Mayor Antonio Villaraigosa said he will interview all three individually by the end of the week before choosing a nominee, who will then need to be confirmed by the City Council. Bratton’s last day with the department is Saturday.

“Over the next several days, I will thoroughly evaluate these very qualified candidates, evaluate them not just on their experience, their skill set, but on their integrity, their character, fortitude, their leadership,” Villaraigosa said.

“Discuss with them how they see the community role as a positive role alongside of the police department; how they plan to maintain the reforms that have helped transform the Los Angeles Police Department; talk to them about their commitment to the city’s new, progressive approach to keeping kids out of gangs and addressing the root causes of crime.

“This process will be comprehensive and thorough. I will move expeditiously, but let me be clear, I will take all the time that I need to make the very best, most informed decision for the people of Los Angeles,” the mayor said.

Villaraigosa added that he will “reach out to a broad cross section of our city for advice and counsel. I will speak to members from virtually every stakeholder community before I am finished in my deliberations.”

The three finalists were chosen by the Los Angeles Police Commission, which interviewed 13 candidates last week.

John Mack, president of the commission, said the five-member panel unanimously selected the three finalists after a three-and-a-half hour meeting behind closed doors.

“It was very difficult because, first of all, we have some outstanding [leaders at the LAPD),” Mack said. “When you start narrowing it down, and when you get down to the nitty-gritty in terms of who should be the last personin or out, that was a very, very difficult decision.”

“We took this very seriously and we very carefully looked at the leadership qualities, the strengths, the weaknesses of those candidates, but it was tough,” Mack said. “Clearly this is the most important decision that we’ve had the opportunity to be part of.”

Beck, commander of the LAPD Detective Bureau, joined the department in 1977 after serving two years in the Los Angeles Police Reserve Corps. He was promoted to sergeant in 1984, lieutenant in 1993 and captain in 1999. He continue rising through the ranks, and was named a deputy chief in August 2006.

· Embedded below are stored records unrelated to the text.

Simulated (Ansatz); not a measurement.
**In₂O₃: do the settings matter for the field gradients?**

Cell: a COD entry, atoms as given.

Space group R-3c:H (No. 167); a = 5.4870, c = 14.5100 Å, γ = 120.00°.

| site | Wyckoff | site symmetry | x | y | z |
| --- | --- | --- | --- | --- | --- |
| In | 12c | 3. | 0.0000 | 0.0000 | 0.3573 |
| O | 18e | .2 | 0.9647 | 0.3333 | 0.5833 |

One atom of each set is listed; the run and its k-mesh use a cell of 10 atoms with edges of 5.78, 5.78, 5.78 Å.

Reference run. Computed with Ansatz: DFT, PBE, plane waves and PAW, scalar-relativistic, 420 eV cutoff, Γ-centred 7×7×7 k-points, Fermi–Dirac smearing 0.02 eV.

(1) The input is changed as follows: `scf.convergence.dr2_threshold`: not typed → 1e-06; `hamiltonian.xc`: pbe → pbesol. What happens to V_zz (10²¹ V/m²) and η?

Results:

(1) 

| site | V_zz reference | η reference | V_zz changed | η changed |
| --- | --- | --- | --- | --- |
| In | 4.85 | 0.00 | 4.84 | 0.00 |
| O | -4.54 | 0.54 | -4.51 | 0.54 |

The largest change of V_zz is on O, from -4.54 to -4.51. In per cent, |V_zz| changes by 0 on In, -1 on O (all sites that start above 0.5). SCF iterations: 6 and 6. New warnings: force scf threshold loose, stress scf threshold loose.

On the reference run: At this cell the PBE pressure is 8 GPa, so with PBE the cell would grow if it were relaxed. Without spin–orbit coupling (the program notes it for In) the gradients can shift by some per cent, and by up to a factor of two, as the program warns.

McDonnell, the department’s second-in-command, has been with the LAPD since 1981. He oversees a variety of divisions within the LAPD, including the Employee Relations Group, Public Information Office, Use-of-Force Review Division, Community Relations Section and Governmental Liaison Section.

Moore, the commander of the department’s Valley Bureau, has been with the LAPD for 27 years. He rose through the ranks, beginning as an officer and rising to the rank of captain in 1998. He oversaw the LAPD’s Rampart division after the corruption scandal that rocked that station. He was promoted to deputy chief in 2004.

When Bratton steps down Saturday, Deputy Chief Michael Downing will take over as interim chief until a final decision is made on a new chief. Downing oversees the LAPD’s counter-terrorism unit.

“I’m going to be put in the role of a shepherd,” Downing said. “The real goal is that we have a smooth transition, that the department and the communities are stable, and that we feed the morale so that we have the support we need to
keep the department in a positive direction.”

Bratton strongly endorsed picking a member of his command staff to replace him. Downing was one of the few members of the command staff who did not apply for the job of police chief.

The mayor’s deputy chief of staff, Matt Szabo, said Villaraigosa’s schedule was
cleared so he could meet with each of the finalists, “so if he wants to spend the whole day with the candidate he’s free to do so.”

Villaraigosa also plans to consult with an advisory group composed of retired federal judge Lourdes Baird, human rights activist Stewart Kwoh, legal expert Ron Olson, civil rights activist Connie Rice and former Secretary of State Warren Christopher, who will serve as chairman. Villaraigosa will meet with the advisory group again after the last interview.

“The chief of police of the Los Angeles Police Department is the most important, high-profile law enforcement position in the nation,” the mayor said. “There’s no other office more critical to the health and safety of the neighborhoods of our city than that of the police chief. Choosing the next police chief is the single most important personnel decision I will make for the remainder of my term as mayor, and maybe the single most important decision I will make in that time.”

Once he chooses a candidate, Villaraigosa plans to reach out to various neighborhoods to introduce his nominee. The nominee will also meet with each member of the City Council, as well as with the city attorney and city controller.

The earliest date the City Council can confirm the nominee is Nov. 10.

Bratton, 62, is leaving Saturday to move back to New York and join an international security firm, Altegrity, which specializes in bringing “professional, modern criminal justice systems” to post-conflict nations like Afghanistan and Iraq.

His nearly seven-year tenure at the helm of the LAPD was praised for driving crime rates to historic lows. Among other achievements, Bratton increased the department’s ranks to 10,000 police officers and helped it achieve compliance with the federal consent decree imposed after the 1998 Rampart scandal.